Life of Christ 163
It is Tuesday evening. Jesus will die tomorrow afternoon. The morning had already seen the unveiling of the dead fig tree and the verbal confrontations with Israel's religious leadership in the Temple. The afternoon had seen the Olivet discourse with its solemn pronouncements of a second coming and Judas Iscariot's secret arrangements to betray Christ. We come now at sundown to the evening of Tuesday. To the Jews this would be the beginning of Wednesday. This was the day of preparation in which the Jewish households made their arrangements to observe Passover and the Feast of Unleavened Bread.
There is some disagreement over whether the Last Supper was a seder or not. Whether one holds the Wednesday or Friday view of the crucifixion does not change the fact that Scripture repeatedly says that Jesus died on the day of preparation. In other words, since Jesus died a day before Passover began then the Last Supper took place 24 hours prior to the accepted observance of the seder.
Those against the Lord's Supper being considered a seder point out that Jesus as an observing Jew would not have celebrated Passover an entire day early. They point out that it would have been impossible to get the lamb properly sacrificed since these were not sacrificed until the afternoon immediately prior to the evening seder. How do you get a proper Passover lamb on Tuesday night when all the lambs were not sacrificed prior to Wednesday afternoon? At the same time, we must accept that Scripture repeatedly calls the Last Supper a Passover (Matthew 26.18-19; Mark 14.14, 16; Luke 22.8, 11, and 15).
How do we reconcile these two contradictory positions? I choose to believe simply that Jesus celebrated Passover a day early with His disciples. If He claimed emphatically to be Lord even of the Sabbath day (Matthew 12.8) why could He not choose when and how to celebrate Passover? And if He could feed thousands with a simple lunch could He not furnish the necessary sacrificial lamb? Of course He could.
Sometime earlier in the afternoon Jesus had sent Peter and John back into Jerusalem to ensure that everything necessary for the seder had been arranged. This was no small task. Cunningham Geike, a nineteenth century Scottish Presbyterian sets the scene for us in his 1893 book The Life and Words of Christ:
The head of each family, as evening closed, began the household purification with the prayer - "Blessed art Thou, O Lord, our God, King of the universe, who hast sanctified us with Thy commandments, and requirest us to remove the leaven," and then proceeded, in rigorous silence, to search every room, gathering every crumb that could be found, and finally tying all up till the following morning. A further search, which must end before noon, was then made for any liquid or solid product of fermented grain, and for all dishes or vessels that had held it. All were taken out of the house, and the crumbs and dough carefully burned, with a repetition of prescribed prayers. The house itself was then cleansed in every part, and no one could enter the unpurified house of a heathen, henceforth, during the feast, without being defiled. Nothing leavened could be eaten or permitted in the house during the next seven days, - for defilement, bringing with it unfitness to eat the Passover, would follow in either case.

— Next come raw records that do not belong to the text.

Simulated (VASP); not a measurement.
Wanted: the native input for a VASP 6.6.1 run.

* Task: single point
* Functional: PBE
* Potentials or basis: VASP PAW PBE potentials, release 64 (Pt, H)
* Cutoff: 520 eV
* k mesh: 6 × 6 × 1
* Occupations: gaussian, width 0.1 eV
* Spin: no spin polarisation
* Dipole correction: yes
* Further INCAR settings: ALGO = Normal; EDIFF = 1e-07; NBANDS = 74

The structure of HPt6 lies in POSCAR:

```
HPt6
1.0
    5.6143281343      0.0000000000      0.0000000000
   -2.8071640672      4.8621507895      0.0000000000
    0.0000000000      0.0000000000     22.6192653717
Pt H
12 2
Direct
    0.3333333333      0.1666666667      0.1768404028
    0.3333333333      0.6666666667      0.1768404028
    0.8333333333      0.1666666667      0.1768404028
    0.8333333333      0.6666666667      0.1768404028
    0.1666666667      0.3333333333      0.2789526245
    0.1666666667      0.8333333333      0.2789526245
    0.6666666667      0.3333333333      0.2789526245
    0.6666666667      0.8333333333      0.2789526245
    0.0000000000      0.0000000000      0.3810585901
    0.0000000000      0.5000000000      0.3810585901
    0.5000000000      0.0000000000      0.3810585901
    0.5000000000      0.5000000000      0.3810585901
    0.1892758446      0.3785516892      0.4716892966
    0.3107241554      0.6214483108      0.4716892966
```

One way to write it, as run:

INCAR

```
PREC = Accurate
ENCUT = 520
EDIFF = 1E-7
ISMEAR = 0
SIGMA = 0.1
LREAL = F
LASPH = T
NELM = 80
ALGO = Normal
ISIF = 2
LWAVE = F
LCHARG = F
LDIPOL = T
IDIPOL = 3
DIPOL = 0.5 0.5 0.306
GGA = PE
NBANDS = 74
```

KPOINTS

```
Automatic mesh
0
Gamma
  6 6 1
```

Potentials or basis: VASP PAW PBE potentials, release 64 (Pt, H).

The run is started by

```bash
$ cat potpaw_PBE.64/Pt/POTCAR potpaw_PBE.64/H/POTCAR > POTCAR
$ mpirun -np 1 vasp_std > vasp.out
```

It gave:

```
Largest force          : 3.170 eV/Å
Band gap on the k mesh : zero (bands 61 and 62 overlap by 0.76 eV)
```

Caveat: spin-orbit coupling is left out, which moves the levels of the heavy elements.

This purification of the house, however, was by no means all. Vessels of any kind, to be used at the feast, were cleansed with prescribed rites, in a settled mode. Metal dishes &c., after being scoured, must be first dipped in boiling water - in a pot used for no other purpose - and then into cold. Iron vessels must be made red-hot; then washed in the same way. Iron mortars, for crushing grain for baking, were filled with red coals, till a thread, tied outside, was burned through. Wooden vessels, after being wetted, were rubbed with a red-hot stone. No clay dish would be used at all if not quite new, and it had to be first dipped thrice in running water, and consecrated by a special prayer. Personal purity was as strictly enforced. Every one had to cut his hair and nails, and to take a bath.
Somehow, on the day prior to the day of preparation, most of these accommodations were already provided for and thus in the evening of that day Jesus and His Apostles came to the Upper Room.
13 And he sendeth forth two of his disciples, and saith unto them, Go ye into the city, and there shall meet you a man bearing a pitcher of water: follow him.
14 And wheresoever he shall go in, say ye to the goodman of the house, The Master saith, Where is the guestchamber, where I shall eat the passover with my disciples?
15 And he will shew you a large upper room furnished and prepared: there make ready for us.
16 And his disciples went forth, and came into the city, and found as he had said unto them: and they made ready the passover.
17 And in the evening he cometh with the twelve.